- The Washington Times - Friday, June 11, 2021

The Justice Department‘s watchdog announced Friday it will open an investigation into the decision by Trump administration prosecutors to subpoena tech giant Apple for data belonging to Democrats on the House Intelligence Committee while on the hunt for media leaks.

Justice Department Inspector General Michael Horowitz announced the probe in a statement, which will also look into government efforts to obtain the private communications of journalists.

“The review will examine the department’s compliance with applicable DOJ policies and procedures and whether any such uses, or the investigations, were based upon improper considerations,” Mr. Horowitz said in a statement. “If circumstances warrant, the OIG will consider other issues that may arise during the review.”

House Judiciary Chairman Jerrold Nadler, New York Democrat, praised Mr. Horowitz for the probe, but called on the Justice Department to do more.
“I am grateful that Inspector General Horowitz has committed to investigating both cases.  His work here will be invaluable,” Mr. Nadler said in a statement.  “An investigation by his office is, however, no substitute for swift action by the Department of Justice.”

Mr. Nadler called on Attorney General Merrick Garland to provide a full accounting of the cases and hold any personnel still at the Justice Department accountable for the subpoenas.
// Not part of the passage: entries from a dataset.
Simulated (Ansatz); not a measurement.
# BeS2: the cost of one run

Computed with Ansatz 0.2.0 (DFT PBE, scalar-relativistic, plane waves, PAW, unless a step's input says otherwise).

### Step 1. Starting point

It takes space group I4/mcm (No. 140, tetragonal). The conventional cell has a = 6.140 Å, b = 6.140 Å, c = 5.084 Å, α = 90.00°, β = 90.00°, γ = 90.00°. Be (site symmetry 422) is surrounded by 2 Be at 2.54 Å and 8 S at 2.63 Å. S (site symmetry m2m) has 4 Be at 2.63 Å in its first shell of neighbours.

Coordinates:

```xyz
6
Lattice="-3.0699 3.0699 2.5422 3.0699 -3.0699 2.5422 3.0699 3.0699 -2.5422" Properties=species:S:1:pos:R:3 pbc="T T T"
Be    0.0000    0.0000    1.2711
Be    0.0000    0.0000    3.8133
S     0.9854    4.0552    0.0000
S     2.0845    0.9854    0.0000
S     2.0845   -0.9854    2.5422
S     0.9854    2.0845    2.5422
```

“If the Department does not make substantial progress towards these two goals, then we on the Judiciary Committee will have no choice but to step in and do the work ourselves,” he said.
Mr. Horowitz’s announcement came just hours after two top Democratic senators demanded the inspector general open a probe and threatened their own investigation.

Senate Majority Leader Charles E. Schumer of New York and Senate Judiciary Committee Chairman Dick Durbin of Illinois called on former Attorneys General Jeff Sessions and William P. Barr to explain their actions, saying they would be forced to come if they refuse.

“Former Attorneys General Barr and Sessions and other officials who were involved must testify before the Senate Judiciary Committee under oath,” the two lawmakers said in a joint statement. “If they refuse, they are subject to being subpoenaed and compelled to testify under oath.”

It is unlikely that subpoenas will be issued, however. With the Judiciary Committee evenly split among both parties, Democrats will need the support of at least one Republican to carry out the threat.

Republicans on the Senate Judiciary Committee have shown an unwillingness to reach across the aisle on Justice Department matters, voting unanimously against President Biden’s most controversial picks for the department.

The Democrats pledged to conduct their own investigations.

“This appalling politicization of the Department of Justice by Donald Trump and his sycophants must be investigated immediately by both the DOJ Inspector General and Congress,” the statement said.

Mr. Schumer and Mr. Durbin join an increasing number of Democrats vowing to probe the subpoenas. House Speaker Nancy Pelosi, California Democrat, and Mr. Nadler have also promised to launch investigations.

News outlets reported late Thursday that prosecutors with the Trump Justice Department subpoenaed Apple for the data from the accounts of Democrats on the House Intelligence Committee. Committee Chairman Rep. Adam Schiff, California Democrat, was among the lawmakers who had his data seized.  

Rep. Eric Swalwell, California Democrat, told CNN that he had been notified by Apple that his data had been collected along with data belonging to his family members, including a minor.

The FBI sent the subpoena to Apple in February 2018, seeking contact information on more than 100 accounts as part of an investigation into the disclosure of classified information, according to The New York Times, which first reported the story. Investigators were said to be looking to identify the leaker behind stories about the contact between Russia and Trump associates in the early days of the Trump administration.

Although the initial investigation under Mr. Sessions turned up no evidence of a leak, Mr. Barr renewed the probe when he took over in 2019.